Through careful trial and error, and persistence equal to Dr. Borlaug’s, Pohlman helped develop the One-Acre Fund model, with its foundation in basic agricultural science and technology, surrounded with an ecosystem of behavioral technology that unlocks its potential.  In practice, all of the participating subsistence farmers could access a small loan with a flexible repayment plan to use in purchasing seeds and fertilizer, and they received extension services on how to successfully grow their crops and market them for maximum profitability.

Implementing an early innovation in working with Rwandan farmers, Pohlman used a non-traditional extension model that accounted for the greater geographic distances between rural and urban areas, the important cultural differences, and Pohlman’s desire to make technology commercially viable.  Instead of hiring educated agronomitst, He and his colleagues at One-Acre Fund trained local community leaders to disseminate the necessary technology education and training.  Pohlman devised a system that relied more on face-to-face meetings as opposed to complicated written crop guides and rigid management “tools.”

He created a small army of farmer agents throughout Rwanda, numbering nearly five hundred full-time staff. Together, they are capable of conducting more than 1,000 small-group trainings a week. Serving farmers in this way creates leadership opportunities in the larger field—in 2016, fully ten percent of Rwanda’s population will e enrolled in Pohlman’s program.
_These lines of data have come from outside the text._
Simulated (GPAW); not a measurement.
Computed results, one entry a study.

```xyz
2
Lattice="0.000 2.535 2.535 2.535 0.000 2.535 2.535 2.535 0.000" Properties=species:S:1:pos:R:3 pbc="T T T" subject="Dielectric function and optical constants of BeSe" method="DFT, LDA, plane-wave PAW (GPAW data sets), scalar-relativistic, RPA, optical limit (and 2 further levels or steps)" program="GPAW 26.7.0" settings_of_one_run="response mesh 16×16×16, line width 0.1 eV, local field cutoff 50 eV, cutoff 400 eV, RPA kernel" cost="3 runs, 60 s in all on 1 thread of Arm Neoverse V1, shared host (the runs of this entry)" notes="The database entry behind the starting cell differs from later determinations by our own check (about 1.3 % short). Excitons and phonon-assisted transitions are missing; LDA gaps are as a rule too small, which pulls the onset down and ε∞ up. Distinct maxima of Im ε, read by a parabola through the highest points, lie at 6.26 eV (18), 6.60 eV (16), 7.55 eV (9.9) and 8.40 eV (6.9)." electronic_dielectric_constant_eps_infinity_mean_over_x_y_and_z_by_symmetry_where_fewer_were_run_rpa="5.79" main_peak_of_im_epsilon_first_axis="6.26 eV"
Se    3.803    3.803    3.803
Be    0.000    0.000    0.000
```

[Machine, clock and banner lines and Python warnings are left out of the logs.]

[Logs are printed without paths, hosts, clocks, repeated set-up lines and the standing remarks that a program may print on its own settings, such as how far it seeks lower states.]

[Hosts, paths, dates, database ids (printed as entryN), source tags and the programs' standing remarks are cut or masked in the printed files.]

In his own words: “I am one member of an amazing team at One Acre Fund. Today, a One Acre Fund field officer in Rwanda will walk miles to teach a farmer how to space her maize; a bookkeeper in Kenya will diligently data-enter a farmer’s credit payment; and a logistics officer in Burundi will overcome axle-breaking mud to get to the last mile. I am proud to serve beside three thousand One Acre Fund staff who every day carry on Dr. Borlaug’s legacy of ‘taking it to the farmer.’ His credo stirs us to do everything we can to deliver the best science and the best services to farmers because they have the most important job in our communities – growing our food.”